Chris: The mask guy who ruined your day if you stole the key?

Shaun: Oh yeah. Good, I was worried for a second I didn’t beat that game either. I still have shreds left. Of dignity, I mean.

Lee: That mask guy, Phanto, would just fly in and kill you. Sure you took the key, but I bet that was just an excuse. I don’t think those keys belonged to him.

Shaun: He wanted to use Mario’s blood to resurrect Koopa. Oh wait, that’s Zelda 2.

Chris: Yeah, I’m pretty sure he’d already stolen them from a Home Depot, and he was pissed that you one-upped him. So he went invincible and chased you for weeks.

Lee: Great. Well, at least a pissed-off sun isn’t chasing me down too. That comes in later days.

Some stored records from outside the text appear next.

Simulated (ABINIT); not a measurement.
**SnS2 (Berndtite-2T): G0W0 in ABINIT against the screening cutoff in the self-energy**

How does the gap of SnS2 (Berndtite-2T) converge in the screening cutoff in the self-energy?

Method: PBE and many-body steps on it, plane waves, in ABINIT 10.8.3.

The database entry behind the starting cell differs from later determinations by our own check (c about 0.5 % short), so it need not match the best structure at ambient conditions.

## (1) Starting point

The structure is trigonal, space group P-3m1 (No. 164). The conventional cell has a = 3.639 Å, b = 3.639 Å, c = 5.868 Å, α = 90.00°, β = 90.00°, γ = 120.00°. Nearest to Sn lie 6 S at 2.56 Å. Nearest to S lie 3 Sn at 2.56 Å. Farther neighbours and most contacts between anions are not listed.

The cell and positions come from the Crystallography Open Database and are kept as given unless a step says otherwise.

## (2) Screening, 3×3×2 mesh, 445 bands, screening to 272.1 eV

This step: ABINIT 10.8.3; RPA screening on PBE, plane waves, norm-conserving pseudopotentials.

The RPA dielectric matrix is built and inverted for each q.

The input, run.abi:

Chris: Let’s face it: Mario 2 was still fun, but its importance to the series is minimal. Hell, the game pretty much assigned that to itself by making the whole thing a dream sequence, which is one of the lamest copout endings out there.

Shaun: Yeah, but it at least it was at a time before that was really cliché. Dallas took care of ruining that narrative technique for everyone. “You want a dream sequence? We’ll give you a whole season of it! And Patrick Duffy shirtless in the shower!” Moving on.

Chris: So you watched Dallas, but didn’t beat Mario 1.

Shaun: My mom liked it a lo…I said moving on!

Cannons, lightning, scrolling, epic music. Can't do much better than that.
Cannons, lightning, scrolling, epic music. Can’t do much better than that.

Super Mario Bros. 3

Shaun: Super Mario Bros. 3 is might be my favorite game of the series, along with Mario 64. It was definitely the Mario game I poured the most time into. I thought about referencing all of the new aspects introduced in this installment, but there is just way too much stuff. It was the sequel that Mario 2 should have been, and it was stellar.

Lee: Dibs on the green shoe.

Chris: Yeah, it pretty much took all the elements from the original and improved them. Liked the warp pipes? Find these whistles, which play a happy tune while they move you to a new world!

Shaun: Warp whistles, navigatable overworld map, airship boss levels, costumes…it’s just way too much stuff. This game established the habit of mainstream Mario titles to reinvent and revolutionize with every installment. Unfortunately, the non-mainstream titles are another story.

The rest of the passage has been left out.